Targeted Journalism… 2

I don’t know if I made up a new term in the title here or not but I think targeted journalism is doing some degree of harm to the U.S. By targeted journalism I mean those news agencies who have a given bias in reporting the news. Of course the most obvious of these is Fox News.  Although they say they are balanced their actual output makes it abundantly clear that they have a far right political bias. Just listen to the hate mongering of their favorites Rush Limburg and people like Glen Beck and Donald Trump. But Fox is not the only one out there to slant their news. The left-wing has MSNBC as their poster child. Being a Democrat I must admit that I watch them from time to time.

I know the Republicans have a steady mantra of the “left wing liberal press” but I seem to see more bias to the right than ever to the left.  There is the Wall Street Journal who after a takeover of a new owner became very Republican. Of course it is calming to see the news where it agrees with my views most of the time. Therein  lies the basic problem. If the only information we read/watch/listen to always agrees with our current views then the likelihood of realizing that we might not be correct in some things we currently believe becomes almost impossible. That being the case our animosity towards those who think differently grows and grows.

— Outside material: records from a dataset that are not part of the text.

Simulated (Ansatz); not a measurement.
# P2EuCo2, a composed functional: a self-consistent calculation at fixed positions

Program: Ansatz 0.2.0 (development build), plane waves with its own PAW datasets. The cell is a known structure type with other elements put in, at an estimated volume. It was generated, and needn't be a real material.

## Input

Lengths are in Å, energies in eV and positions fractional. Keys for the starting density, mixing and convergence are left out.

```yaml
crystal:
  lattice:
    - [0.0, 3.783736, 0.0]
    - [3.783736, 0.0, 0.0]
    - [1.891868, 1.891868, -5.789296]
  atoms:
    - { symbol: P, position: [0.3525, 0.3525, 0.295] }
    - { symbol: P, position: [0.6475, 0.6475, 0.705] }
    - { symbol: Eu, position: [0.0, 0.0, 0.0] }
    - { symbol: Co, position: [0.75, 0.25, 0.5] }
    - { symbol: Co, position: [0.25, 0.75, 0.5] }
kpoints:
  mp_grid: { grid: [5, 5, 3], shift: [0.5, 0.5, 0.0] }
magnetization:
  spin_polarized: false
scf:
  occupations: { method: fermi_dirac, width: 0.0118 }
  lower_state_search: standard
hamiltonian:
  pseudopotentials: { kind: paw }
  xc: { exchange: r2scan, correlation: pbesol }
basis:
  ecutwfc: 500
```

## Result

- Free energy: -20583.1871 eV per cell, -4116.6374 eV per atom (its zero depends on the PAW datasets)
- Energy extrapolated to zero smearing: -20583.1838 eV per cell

I am old enough to vividly remember when news agencies went to great efforts to provide a very balanced reporting. In those days it was very difficult to see if they had any political bias. When David Brinkley who on his live Sunday morning broadcast “This Week” thought the mics were off and made a less than flattering remark about President Clinton it caused shock waves throughout the industry! And then there was Walter Cronkite; he was the patriarch of news reporters. I still don’t know if he had a personal political preference. And that is the way it should have been.

When we get all our news from sources that are politically aligned with our current philosophy it can prevent us from broadening our horizons. Some might say it prevents us from growing. It can drive us into a narrow sectarian viewpoint. If we are never told that some of the things we might believe are harmful to us as a society how can we prevent ourselves from going down that path. It is widely acknowledged that our freedom of the press is one of the reasons our form of government has survived where others have failed. I am just fearful that in recent years we are severely weakening this institution with all the political bias that appears in it.

But what do I know.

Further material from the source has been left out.